Building an Integrated Capital Market in East Asia

Abstract

This paper takes stock of the state of financial integration in East Asia. It contrasts the international integration of equity markets, the regional integration of the markets for bonds and syndicated loans denominated in US dollars, and the insularity of most local currency bond markets. In the last, it finds that the regional issuance in the Japanese foreign bond ("Samurai") and euroyen markets did not recover from the shocks during and after the Asian financial crisis. However, it finds a strong element of regional integration in the "Uridashi" market in which Japanese investors have bought relatively large sums of Australian and New Zealand dollar bonds. Regional central banks have sought to jump-start development of domestic bond markets by investing limited amounts of their official foreign exchange reserves in each other's domestic bond markets. The willingness of Japanese investors to take on the currency risk of the Australian and New Zealand dollars offers hope that capital can flow within the region without the vehicle of an extra-regional currency.

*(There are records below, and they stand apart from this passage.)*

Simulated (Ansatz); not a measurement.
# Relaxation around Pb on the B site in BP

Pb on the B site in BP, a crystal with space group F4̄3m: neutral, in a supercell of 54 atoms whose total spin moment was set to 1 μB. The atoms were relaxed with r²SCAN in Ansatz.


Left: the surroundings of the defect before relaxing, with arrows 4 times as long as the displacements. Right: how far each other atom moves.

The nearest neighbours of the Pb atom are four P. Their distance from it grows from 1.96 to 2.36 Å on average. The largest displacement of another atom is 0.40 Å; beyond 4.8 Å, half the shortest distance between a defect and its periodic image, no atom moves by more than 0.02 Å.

The largely global integration of East Asian equity markets highlights the risk of opening bond markets to global investors if institutional investors in the region remain sidelined in domestic assets. Without a substantial regional bid for equities, investors in individual economies can end up bearing the brunt of heavy selling by global investors. If institutional investors in the region were able to invest more abroad, they could help lend stability to local bond markets.